Teens love bullshit because they know how good it is for growing mushrooms.
Coolville is cool, right?
This text should appear verbatim below the title on every cover. Call it targeted marketing.
Wait are footnotes1 cool now?
1. The superfluous ones, at least.
footnotes
…yet…
Look at you guys and your fancy anchored footnotes!
Agreed. I subscribe to Vice’s RSS feed and the vast majority of articles are very left leaning.
I suspect someone’s not doing a very good job of distinguishing “cool” from “cool!”
The former is:
“Sorry I’m late, the bus took forever.”
“S’cool, no worries.”
or
“Check out this new Google search where you can upload a picture and it’ll find ones that look like it!”
“Oh, cool.”
The latter is an affirmation of hip or stylish status:
“That jacket is awesome, where’d you get it?”

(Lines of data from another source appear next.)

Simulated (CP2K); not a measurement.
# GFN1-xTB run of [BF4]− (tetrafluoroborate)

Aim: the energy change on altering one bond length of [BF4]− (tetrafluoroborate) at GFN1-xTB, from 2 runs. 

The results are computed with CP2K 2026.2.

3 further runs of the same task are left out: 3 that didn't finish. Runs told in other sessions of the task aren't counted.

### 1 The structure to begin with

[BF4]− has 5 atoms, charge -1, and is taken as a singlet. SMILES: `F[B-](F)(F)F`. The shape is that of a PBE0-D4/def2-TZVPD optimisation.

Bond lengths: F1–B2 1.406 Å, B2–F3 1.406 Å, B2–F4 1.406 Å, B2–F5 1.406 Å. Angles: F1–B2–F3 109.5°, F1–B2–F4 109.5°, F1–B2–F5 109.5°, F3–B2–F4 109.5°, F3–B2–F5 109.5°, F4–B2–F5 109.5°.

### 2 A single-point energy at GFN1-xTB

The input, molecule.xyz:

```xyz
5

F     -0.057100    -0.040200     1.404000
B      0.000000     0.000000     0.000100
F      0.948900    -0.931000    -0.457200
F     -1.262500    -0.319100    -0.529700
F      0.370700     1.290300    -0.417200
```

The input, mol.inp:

“Bought it in Japan over the summer.”
“That’s fuckin’ cool!”
or
“Check out this bootleg vinyl — a demo session with Mike Patton and Eugene Chadbourne.”
“Oh, cool!”
Of the People stories that I’ve looked at in detail (admittedly a narrow selection), they’ve been surprisingly well-referenced.
Vice was the magazine for reactionary, nihilistic young pseudo-intellectuals for so long that old people like us have never bothered to reevaluate it. It was like Spin, except evil instead of just redundant.
Maybe it’s better now? Oops, too late, nobody cares.
My 16yo is a huge Ben Folds fan. So I don’t care what she thinks about Vice.
It’s a lot better now. They (like so many of us) for the most part grew out of that snotty NYC hipster cocaine and secret nightclubs and trashy fashion scene and now do legit journalism. They have different subchannels for specific areas of interest — Broadly for lady stuff, Motherboard for tech, Munchies for food, etc. The HBO show alone is enlightening and more committed than most anything on network TV, although it is a little war-junkie and stunty.
(I like how they keep sending that skinny little white nerd on the some of the most intimidating assignments, like interviewing paranoid Somalian warlords.)
Was there ever a time when they weren’t?
I think the problem a lot of us have with Vice boils down to the people that represent the reporting, most visible on the HBO show or online videos but in much of the writing too (since the writers’ personalities come through so strongly). They are snotty, obnoxious NYC hipsters - doing legit, often important journalism, covering stories that few others are right now, but their motivation for doing it seems more about how they are perceived (trying to be cool and edgy) than the actual story (and living their fantasy of being Hunter S. Thompson).
It can certainly be an amusing juxtaposition to see a skinny little white nerd interviewing Somalian warlords, and in normal circumstances that kind of juxtaposition can objectively help the interview by making the subject more at ease, but with Vice it feels too deliberate - the reporters basically insert themselves into the story, beyond what’s appropriate, for the sake of making it edgy.
Certainly, many reporters have had big egos and inserted themselves into stories in the past, but the way the Vice people do it is different - because they’re trying to be cool. It feels inauthentic and manipulative (and it works on a lot of people my age).
That said, despite the alt-right founder, as discussed in this thread, I do believe the people there are genuinely leftists/progressives, and the slant they take in the general news coverage is not wrong or bad in some way. I think few would read it if not for the trying-to-be-gonzo stuff also being there, since other outlets do general progressive news coverage and investigative reporting far better.
Even when I was a teen, I knew People magazine is nowhere near as cool as this:
Vise is infinitely cooler than Vice
Surely, they missed the truly cool teens by using the cool/aware scale…
Everybody knows that the most woke kids use the 3D wired/tired/expired scale to rate things.